This image from the NASA/ESA Hubble Space Telescope captures a small portion of the Small Magellanic Cloud (SMC). The SMC is a dwarf galaxy and one of the Milky Way’s nearest neighbors, lying only about 200,000 light-years from Earth. It makes a pair with the Large Magellanic Cloud, and both objects are best seen from the Southern Hemisphere, but are visible from some northern latitudes as well.

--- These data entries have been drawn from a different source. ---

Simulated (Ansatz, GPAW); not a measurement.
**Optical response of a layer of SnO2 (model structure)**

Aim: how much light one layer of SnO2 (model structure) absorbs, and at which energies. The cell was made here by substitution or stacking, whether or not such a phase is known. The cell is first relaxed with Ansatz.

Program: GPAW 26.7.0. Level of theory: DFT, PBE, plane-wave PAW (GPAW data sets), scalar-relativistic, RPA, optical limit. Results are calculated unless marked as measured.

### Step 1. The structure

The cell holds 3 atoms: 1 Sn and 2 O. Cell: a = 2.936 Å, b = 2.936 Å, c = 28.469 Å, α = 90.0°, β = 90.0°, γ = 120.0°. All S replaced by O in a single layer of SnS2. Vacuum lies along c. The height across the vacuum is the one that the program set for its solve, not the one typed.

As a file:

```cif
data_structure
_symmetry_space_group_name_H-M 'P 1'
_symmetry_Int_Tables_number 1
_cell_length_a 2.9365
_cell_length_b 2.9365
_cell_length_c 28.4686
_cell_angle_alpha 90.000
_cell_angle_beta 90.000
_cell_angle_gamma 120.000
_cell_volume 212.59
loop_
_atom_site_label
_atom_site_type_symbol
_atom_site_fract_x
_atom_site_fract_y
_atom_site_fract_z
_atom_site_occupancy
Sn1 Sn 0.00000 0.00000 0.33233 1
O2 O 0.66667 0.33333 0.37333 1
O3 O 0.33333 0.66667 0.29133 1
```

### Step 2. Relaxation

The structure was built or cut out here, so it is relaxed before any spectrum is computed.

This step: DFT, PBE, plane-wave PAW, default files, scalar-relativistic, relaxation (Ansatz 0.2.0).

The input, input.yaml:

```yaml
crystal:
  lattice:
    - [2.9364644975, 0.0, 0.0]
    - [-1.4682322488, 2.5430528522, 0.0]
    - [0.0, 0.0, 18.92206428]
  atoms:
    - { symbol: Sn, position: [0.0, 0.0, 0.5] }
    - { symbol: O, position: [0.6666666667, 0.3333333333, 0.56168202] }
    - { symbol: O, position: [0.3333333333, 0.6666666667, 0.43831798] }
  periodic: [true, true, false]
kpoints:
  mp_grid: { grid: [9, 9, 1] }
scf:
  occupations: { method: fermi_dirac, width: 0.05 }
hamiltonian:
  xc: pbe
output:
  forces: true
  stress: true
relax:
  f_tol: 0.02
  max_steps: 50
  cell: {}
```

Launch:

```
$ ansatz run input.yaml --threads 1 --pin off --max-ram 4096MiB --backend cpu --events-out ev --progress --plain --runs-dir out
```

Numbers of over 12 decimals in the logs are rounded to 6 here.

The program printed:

The Small Magellanic Cloud contains hundreds of millions of stars, but this image focuses on just a small fraction of them. These stars comprise the open cluster NGC 376, which has a total mass only about 3,400 times that of the Sun. Open clusters, as the name suggests, are loosely bound and sparsely populated. This distinguishes open clusters from globular clusters, which generally appear as a continuous blur of starlight at their centers because they are so crammed with stars. In the case of NGC 376, individual stars are clearly discernable even in the most densely populated parts of this image.
The data in this image come from two different astronomical investigations which relied on two of Hubble’s instruments: the Wide Field Camera 3 (WFC3) and the Advanced Camera for Surveys (ACS). The first investigation used the ACS to explore a handful of star clusters in the Small Magellanic Cloud and helped astronomers explore topics including the abundance of low- and high-mass stars in different environments. The second investigation used both the WFC3 and ACS, and aimed to answer fundamental questions about the lives of stars and help astronomers understand precisely where, when, why, and how stars form.